An 18% jump in average realizations (or the money made from each sale) from a year ago helped boost Ashok Leyland Ltd’s June quarter performance, compensating for a 10% dip in sales volumes during the quarter. The upshot was a 6% growth in revenue compared with the same period last year. That didn’t enthuse investors and the stock took a beating, closing about 4% lower.
Interest costs are clearly a concern; they rose nearly 70% from the year-ago period, mainly on account of higher working capital requirements. This is perhaps due to higher inventory of finished goods. Further, a change in accounting policy led to amortization of leased property, which was so far accounted for under the head “other expenditure”. So, while other expenditure was reduced, the same was charged under depreciation, which increased by 38%.

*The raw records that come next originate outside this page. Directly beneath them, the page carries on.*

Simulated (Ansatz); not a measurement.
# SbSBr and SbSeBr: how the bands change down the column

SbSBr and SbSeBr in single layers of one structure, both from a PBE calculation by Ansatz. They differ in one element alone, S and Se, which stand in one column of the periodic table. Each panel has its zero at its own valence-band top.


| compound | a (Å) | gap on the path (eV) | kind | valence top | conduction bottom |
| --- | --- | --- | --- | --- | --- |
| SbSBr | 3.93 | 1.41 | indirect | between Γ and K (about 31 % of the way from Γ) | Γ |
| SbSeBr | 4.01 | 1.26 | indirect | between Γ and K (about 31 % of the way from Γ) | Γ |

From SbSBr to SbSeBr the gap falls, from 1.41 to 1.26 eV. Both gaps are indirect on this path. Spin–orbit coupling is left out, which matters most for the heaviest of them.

Also See | Left behind (Graphic)
Staff cost as a percentage of sales also increased. Higher interest and depreciation together hit net profit, which fell 30% from a year ago.
The Street is also worried about flattish realizations when compared with the preceding quarter and a 36% drop in volumes. The firm reiterated a drop in sales in the southern market, which has been its stronghold in the truck segment. A report by Angel Broking Ltd says, “During 1QFY2012 (quarter ended June), the company lost 500 basis points of market share in the medium and heavy commercial vehicle segment and its share currently stands at 22.2%.” One basis point is one-hundredth of a percentage point.
The question is: does this confirm the predicted slowdown in the trucks segment or does it reflect trying times for the firm in terms of competition? The fact that its competitor Tata Motors Ltd registered 8% growth in volumes in medium and heavy vehicles from a year ago suggests the latter is also a strong factor.
Lower volumes also imply poor operating leverage. This is reflected in the steep drop of 390 basis points in operating profit margins from the preceding quarter.
The management expressed that rising fuel costs and interest rates, along with higher cost of ownership, softened demand in the June quarter. Relief came by way of a 30% jump in exports.
Ashok Leyland’s shares trade at Rs50.70 apiece on BSE. At its current market price, the stock is valued reasonably at around 10 times fiscal 2013 earnings. However, moderation in sales and the strain on its profitability is likely to tell on the stock.